Off To See The Wizard
The older I get, the more Michigan winters wear me down. I need a respite from the cold, ice and snow, even if just for a week or two. So last November I planned a road trip to the southwest, even purchasing tickets to see The Wizard of Oz at the Sphere in January. Some 2 million tickets have already been sold to this Las Vegas show so I figured it must be good. And I'd be away from Michigan in January.
As soon as I purchased tickets on-line, I knew things might get tricky. I don't do today's technology well. I don't own a cell phone and the tickets required a cell phone to enter the Sphere to see the Wizard. These were expensive tickets too at over $200 each so I didn't want to screw up. I didn't even have a Ticketmaster account and you needed one.
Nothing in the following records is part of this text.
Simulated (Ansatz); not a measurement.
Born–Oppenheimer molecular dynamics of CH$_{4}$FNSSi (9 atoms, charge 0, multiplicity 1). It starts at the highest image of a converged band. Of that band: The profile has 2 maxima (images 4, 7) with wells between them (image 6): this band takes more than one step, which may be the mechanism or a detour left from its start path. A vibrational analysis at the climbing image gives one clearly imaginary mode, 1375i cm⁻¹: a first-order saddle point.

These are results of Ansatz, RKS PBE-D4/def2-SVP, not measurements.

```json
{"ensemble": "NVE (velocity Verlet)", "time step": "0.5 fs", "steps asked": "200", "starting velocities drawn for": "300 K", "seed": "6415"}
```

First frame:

So I got a Ticketmaster account on my wife's cell phone and made sure our tickets were showing on there. As back-up, I printed out the tickets too even though I was warned that paper tickets would not be accepted. I booked a room at the Venetian Resort which has a covered bridge you can walk to get to the Sphere. Despite getting a new knee last year, my wife suffers pain if she walks moderate distances.
We dodged the snowstorms that pummeled most of the country in January as the southwest was largely spared. After checking in at the Venetian, I saw signs right away that said the bridge to the Sphere was closed because of a convention. You had to head in the opposite direction, enter and leave another resort hotel, then go outside, reverse direction and walk quite a distance to get to the Sphere. Quite a walk. I don't think Dorothy walked this far to get to the Emerald City.
I thought I'd ask at the Venetian customer service desk to see if there was an easier way to get there for the mobility impaired. You would have thought I was the Scarecrow asking the Wizard for a brain. “Do you need someone to push a wheelchair?” she asked. No! I just thought they might have a shuttle or something similar for their elderly guests. I should note here that Wendy and I sometimes feel like we're the oldest folk in these concert-type events.
So we walked. And walked. There weren't even benches for us to sit and rest. Almost at the Sphere entrance, we got out Wendy's phone and tried to pull up our Ticketmaster tickets. We got to the Ticketmaster site, but then we got that spinning wheel image that indicated our Wifi access was stuck in a loop. The Sphere seats up to 20,000 guests and if many of them are also accessing their own Wifi, it can cause trouble for folks with less powerful cell phones, like our's.
Still we got in line but our cell phone kept spinning its wheels even as we approached the ticket-taker. Do you ever hate it when you're in a long line of people and the person in front has an issue? I do too but this time I was that person. Having the paper tickets turned out to be a smart idea though as it proved we did have tickets. And after getting pulled out of line and passed on to a couple different more tech savvy people, we did access our tickets on our cell. And we were finally off to see the Wizard.
Thankfully, the show was worth the effort. With the movie encapsulating you from all sides, you really felt you were there with Dorothy. Your seat shook when her house landed in Oz, apples dropped from the sky when trees hurled their fruit at Dorothy and company, and leaves blew through the theater when the tornado approached.
Then we went to the San Diego Zoo and after that Tombstone, Arizona. We even hit a couple national parks along the way and pulled off a surprise visit to Wendy's sister whom we haven't seen in many years. But I do admit that after two weeks of bad coffee, occasional bad directions from our cell phone navigator, bad traffic and, yes, even bad weather I had to agree with Dorothy with one observation on her adventure. There's no place like home.